I love collecting new dishes and glasses. I’ll blame it on being a sometimes food blogger. You need a variety of props for your photos, right? If I’m being totally honest, though, it’s probably related to my love of shopping and collecting anything for the kitchen.I picked up this glass pitcher on a clearance rack ages ago. I was planning to etch it from the time it was purchased-I just hadn’t quite figured out what I was going to etch yet. When you want to etch glass, the first step is making sure you start with a squeaky clean surface. Finish® Max in 1™ takes care of that. The formula’s Glass Protect Action helps prevent glass corrosion, protecting your glasses wash after wash.With your pitcher nice and clean, the next step is applying the stencil. I was able to cut my own with my Silhouette. If you don’t have a digital cutter, no worries. Just find someone who sells vinyl monograms and order one! Make sure when you place the order that you make it clear that you want the outside vinyl, not the monogram itself. Unfortunately, you can’t get both-the process of removing the monogram to create the stencil will typically ruin it. You can usually order a monogram this size from between $1 and $2. If you’re looking for a single letter, check for etching stencils at your local craft store.

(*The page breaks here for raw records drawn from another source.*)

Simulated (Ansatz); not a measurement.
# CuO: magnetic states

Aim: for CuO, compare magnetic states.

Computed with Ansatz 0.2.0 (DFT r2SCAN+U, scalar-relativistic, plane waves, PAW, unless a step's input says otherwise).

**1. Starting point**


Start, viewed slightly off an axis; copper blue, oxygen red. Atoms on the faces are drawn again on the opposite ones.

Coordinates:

Once you’ve applied the stencil, it’s time to add the etching cream. Apply a thick and even coat of the cream to your pitcher. A bristle or foam brush will work. Carefully avoid getting the cream on any parts of the glass you don’t plan to etch. If your stencil is too small, add extra coverage with painting tape.
The package of your etching cream will have a recommended time that you should allow it to set. I typically allow twice that time to ensure thorough etching. After your etching process is complete, rinse your pitcher in cold water.